A Better Cambridge takes the threat of climate change seriously, and we welcome efforts to combat the threat of increased flooding and heat over the next several decades. We believe that much of what is contained within the proposed climate overlay district zoning petition deserves serious consideration by the Planning Board and City Council. However, we worry that some of the petition’s recommendations will undermine the creation of much-needed affordable housing in the following ways:
Affordable housing will be less financially viable
In order to compete for public funding and leverage economies of scale, new affordable housing projects must contain at least 40 units. The high cost of land in Cambridge, combined with the proposed requirements for open space, permeable land, setbacks and tree cover, will make this difficult to achieve. Some market-rate developments may still be feasible, but they will likely be more expensive and less dense. What’s more, fewer units will be created under the city’s most recent affordable zoning ordinance, which mandates that at least 20 percent of a housing development be affordable.
It’s true that the petition allows for increased building height. The authors frame this as a way for developers to compensate for the land that will be set aside for other uses. There’s a catch, however: The petition prohibits adding density by raising the floor area ratio (FAR).
FAR is the ratio of a building’s total floor area to the size of the land on which it is built. For instance, a FAR of 2.0 allows a developer to build two floors over an entire lot (or four floors over half the lot).
Though they will be able to build taller, the cap on FAR will prevent developers from adding more usable floor space — thus depriving them of an important tool to offset their costs.
Buildable sites will be reduced
The Alewife district is a transit-rich location that contains some of the city’s last available large-scale land. If we are to meet our present and future housing needs, we must make the most of this resource.
This petition reduces buildable land in a number of ways. It establishes 25-foot yard setbacks for mature shade trees and mandates that at least 30 percent of lot area receives tree canopy coverage. It also sets aside 30 percent of each site for open space. The petitioners state a preferences for using “green infrastructure” — such as planting trees and creating landscapes — to capture stormwater, rather than underground storage tanks. But where storage tanks are allowed, they are required to be 50 percent larger than anticipated flood volume capacity.
Taken individually, these items may have environmental benefits, but added together they limit the areas where dense, transit-oriented development is feasible.
Housing will take longer to build — if it is built at all
The petition will subject almost all new construction in the Alewife District — as well as certain parts of Cambridgeport and East Cambridge — to the lengthy special permit process. This will make it much more costly and time-consuming to build new housing in those areas, particularly moderately-sized projects.
Though the petitioners deny that they are seeking a moratorium on housing development, the practical effects of some of their proposals are effectively the same. For instance, Alewife consists of a number of single roads that terminate, but the petition prevents new development on “dead-end roads”. This provision would effectively freeze construction until the city connects these streets into larger networks.

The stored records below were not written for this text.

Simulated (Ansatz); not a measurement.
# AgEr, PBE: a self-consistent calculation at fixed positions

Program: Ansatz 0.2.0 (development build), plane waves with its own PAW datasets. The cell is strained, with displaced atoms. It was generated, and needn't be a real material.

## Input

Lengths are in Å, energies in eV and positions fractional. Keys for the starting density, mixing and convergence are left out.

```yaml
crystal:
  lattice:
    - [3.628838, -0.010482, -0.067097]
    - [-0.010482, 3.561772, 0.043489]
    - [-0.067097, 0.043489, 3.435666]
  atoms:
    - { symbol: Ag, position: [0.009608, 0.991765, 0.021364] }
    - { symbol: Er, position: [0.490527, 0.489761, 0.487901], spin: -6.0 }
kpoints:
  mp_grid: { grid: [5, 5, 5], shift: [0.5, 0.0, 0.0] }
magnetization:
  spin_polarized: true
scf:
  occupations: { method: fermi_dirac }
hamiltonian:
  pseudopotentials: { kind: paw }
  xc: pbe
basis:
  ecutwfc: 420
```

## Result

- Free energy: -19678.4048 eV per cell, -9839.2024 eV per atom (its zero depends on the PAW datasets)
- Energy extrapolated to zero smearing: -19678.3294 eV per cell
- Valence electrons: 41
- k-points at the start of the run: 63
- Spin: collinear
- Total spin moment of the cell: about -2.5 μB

We must achieve both environmental protection and economic viability
We know how to build resilient housing on flood plains. This is already being done responsibly around the country and in our region. But many of the petition’s flood mitigation proposals far exceed the required remedies of our Commonwealth’s own environmental regulations, which are some of the most rigorous in the nation. In addition, the city already has many tools at its disposal to guarantee appropriate development, including EPA and DEP regulations that this petition ignores.
Overly-stringent flood plain protections and open space requirements may all but economically and physically stifle new construction, particularly affordable housing, due to higher costs and dimensional restrictions. This cannot be ignored, especially as our city faces a persistent affordable housing crisis. A more expensive Cambridge is not a more livable Cambridge.
ABC believes that the authors of this petition are sincere in their efforts to address climate change, and we recognize that the massive challenges we face require an active governmental response. However, we question the timing of this petition. The city is coming close to the end of the Envision Cambridge planning process, on which it has spent millions of dollars. We believe that the results will address many of the current petition’s problems.
We look forward to working with all concerned parties to craft a zoning plan that protects our most vulnerable neighborhoods from rising tides, without shutting out those who wish to live here.